Morton College hires Fields as college president

Jean Lotus
Stan Fields

Stan Fields

Faculty concerned with new president’s lack of college-level experience

The Morton College board voted Jan. 21 to hire as its president a Berwyn elementary school superintendent, in spite of a September faculty letter protesting the candidate had no college-level experience.

Dr. Stanley Fields was appointed president of the college after a months-long search.

“I am humbled and excited by this appointment,” Fields said at the meeting. “I look forward to doing my part to take Morton College to even greater heights in academic success.”

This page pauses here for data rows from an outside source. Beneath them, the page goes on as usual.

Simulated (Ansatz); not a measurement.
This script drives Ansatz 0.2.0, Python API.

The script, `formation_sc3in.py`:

But Morton College faculty complained in September in a public letter that Fields had no experience at the college level. The letter accused the board of downgrading the qualifications of candidates and warned that the school might be flagged by the Higher Learning Commission during their 2016 accreditation review.

“The faculty find the consideration of a grade-school superintendent … unqualified,” the letter said.

After Thursday’s vote, Morton Faculty Assembly President Steven Ginley commented in an email: “I remain concerned about Dr. Fields’ lack of college level administrative experience. But as the board’s chosen president I am obliged to give him every opportunity to prove himself to be a great college president.”

Fields has been superintendent of Berwyn South District 100 since 2009 where he’s been a polarizing figure in the elementary district. He’s blamed in Berwyn for leading two unsuccessful 2014 referenda, which were voted down by more than 70 percent of voters. He has also been criticized for his cozy relationship with Apple, a vendor of student iPads and televisions to the district.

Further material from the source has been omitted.